U.S. Urges Dominican Over Corn Syrup Tax

Associated Press

U.S. Urges Dominican Over Corn Syrup Tax

24 September 2004

A U.S. lawmaker urged the Dominican president Friday to veto a 25 percent import tax on corn syrup, warning it could bring an end to a free-trade agreement between the two countries.

Dominican President Leonel Fernandez "has the political capital to tell Congress it’s a mistake ... that it jeopardizes our free-trade agreement," said U.S. Rep. Jerry Weller, an Illinois Republican who helped negotiate the free-trade pact reached in August.

In a 20-10 vote, the Dominican Senate passed the tax Thursday, bucking warnings from U.S. trade officials that it violated the trade agreement.

Fernandez, who has spoken out against the tax, has not decided whether he will veto it, said Roberto Rodriguez, a presidential spokesman. The president has eight days to sign or veto the bill before it becomes law.

Dominican lawmakers said without the tax, corn syrup competition would devastate the Caribbean nation’s sugar cane industry, one of its largest and most lucrative.

"To protect our production of sugar cane we need to impose this tax," said Sen. Ramon Albuquerque from the opposition Dominican Revolutionary Party.

Proposal detractors said losing the free-trade agreement would weaken the Spanish-speaking nation against competing countries in Central America.

Free-trade zones are areas where companies can manufacture goods without having to pay import taxes on raw materials or export taxes on the final product.

Companies operating in free-trade zones are a leading employer in the Dominican Republic, with 530 of them employing 170,833 people in 2002.

The syrup import tax is part of a larger fiscal reform package that includes 10 to 20 percent tax hikes on domestic beer and tobacco sales, international travel and the general sales tax.

The legislation presents a major dilemma for Fernandez because he needs passage of the reform to restart negotiations with the International Monetary Fund for some $600 million in loans to give the struggling economy a boost.

But losing the free-trade agreement would be seen as a major political defeat, and it could damage relations with the United States, the Dominican Republic’s No. 1 trading partner.

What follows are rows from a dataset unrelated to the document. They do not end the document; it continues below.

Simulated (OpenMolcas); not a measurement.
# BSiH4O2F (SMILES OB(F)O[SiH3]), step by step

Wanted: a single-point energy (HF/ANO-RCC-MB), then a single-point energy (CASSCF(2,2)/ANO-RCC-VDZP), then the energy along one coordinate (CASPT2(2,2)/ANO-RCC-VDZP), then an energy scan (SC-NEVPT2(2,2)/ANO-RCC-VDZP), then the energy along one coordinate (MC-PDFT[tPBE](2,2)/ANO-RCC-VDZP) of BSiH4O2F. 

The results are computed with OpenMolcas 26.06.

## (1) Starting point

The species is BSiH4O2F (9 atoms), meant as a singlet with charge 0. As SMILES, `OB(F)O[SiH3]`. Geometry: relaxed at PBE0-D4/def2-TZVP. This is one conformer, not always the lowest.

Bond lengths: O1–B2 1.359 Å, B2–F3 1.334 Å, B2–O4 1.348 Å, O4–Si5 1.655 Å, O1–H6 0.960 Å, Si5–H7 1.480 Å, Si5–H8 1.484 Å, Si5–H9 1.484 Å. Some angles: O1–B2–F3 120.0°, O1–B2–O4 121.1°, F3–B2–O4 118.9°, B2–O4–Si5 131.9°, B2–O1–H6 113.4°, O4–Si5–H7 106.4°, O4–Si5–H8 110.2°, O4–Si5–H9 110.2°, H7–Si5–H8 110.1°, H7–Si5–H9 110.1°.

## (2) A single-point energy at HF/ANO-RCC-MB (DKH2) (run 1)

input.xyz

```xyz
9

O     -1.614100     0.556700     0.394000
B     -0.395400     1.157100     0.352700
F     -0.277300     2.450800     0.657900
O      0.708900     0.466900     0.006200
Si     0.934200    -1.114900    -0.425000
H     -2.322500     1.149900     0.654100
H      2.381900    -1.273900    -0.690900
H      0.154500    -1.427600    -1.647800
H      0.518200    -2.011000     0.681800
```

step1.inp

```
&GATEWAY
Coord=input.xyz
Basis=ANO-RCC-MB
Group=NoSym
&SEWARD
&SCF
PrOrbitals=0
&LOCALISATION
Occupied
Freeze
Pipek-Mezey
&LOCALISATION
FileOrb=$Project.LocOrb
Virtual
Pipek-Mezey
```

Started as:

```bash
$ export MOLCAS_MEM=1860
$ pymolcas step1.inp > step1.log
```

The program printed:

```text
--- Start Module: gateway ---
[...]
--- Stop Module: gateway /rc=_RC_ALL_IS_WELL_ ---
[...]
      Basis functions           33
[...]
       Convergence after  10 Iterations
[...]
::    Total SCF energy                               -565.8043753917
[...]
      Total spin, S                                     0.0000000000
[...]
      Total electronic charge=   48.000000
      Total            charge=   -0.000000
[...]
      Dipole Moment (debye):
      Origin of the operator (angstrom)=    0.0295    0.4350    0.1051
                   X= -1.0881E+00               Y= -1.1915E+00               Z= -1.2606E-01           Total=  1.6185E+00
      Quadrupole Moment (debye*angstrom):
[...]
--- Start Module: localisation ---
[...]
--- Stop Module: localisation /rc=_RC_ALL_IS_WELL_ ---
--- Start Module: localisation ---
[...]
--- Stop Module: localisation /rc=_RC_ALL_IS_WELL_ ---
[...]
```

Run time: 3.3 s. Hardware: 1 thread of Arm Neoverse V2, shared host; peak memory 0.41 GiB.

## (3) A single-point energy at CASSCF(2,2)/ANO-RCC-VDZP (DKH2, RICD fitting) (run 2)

In 2003, the United States exported 32.85 tons of corn syrup, or $25,000 worth, to the Dominican Republic, according to the U.S. Census Bureau.

In a letter to Fernandez last week, U.S. Trade Representative Robert Zoellick said if the corn syrup tax becomes law, "I could not recommend including the Dominican Republic in the free-trade agreement package for consideration by U.S. Congress."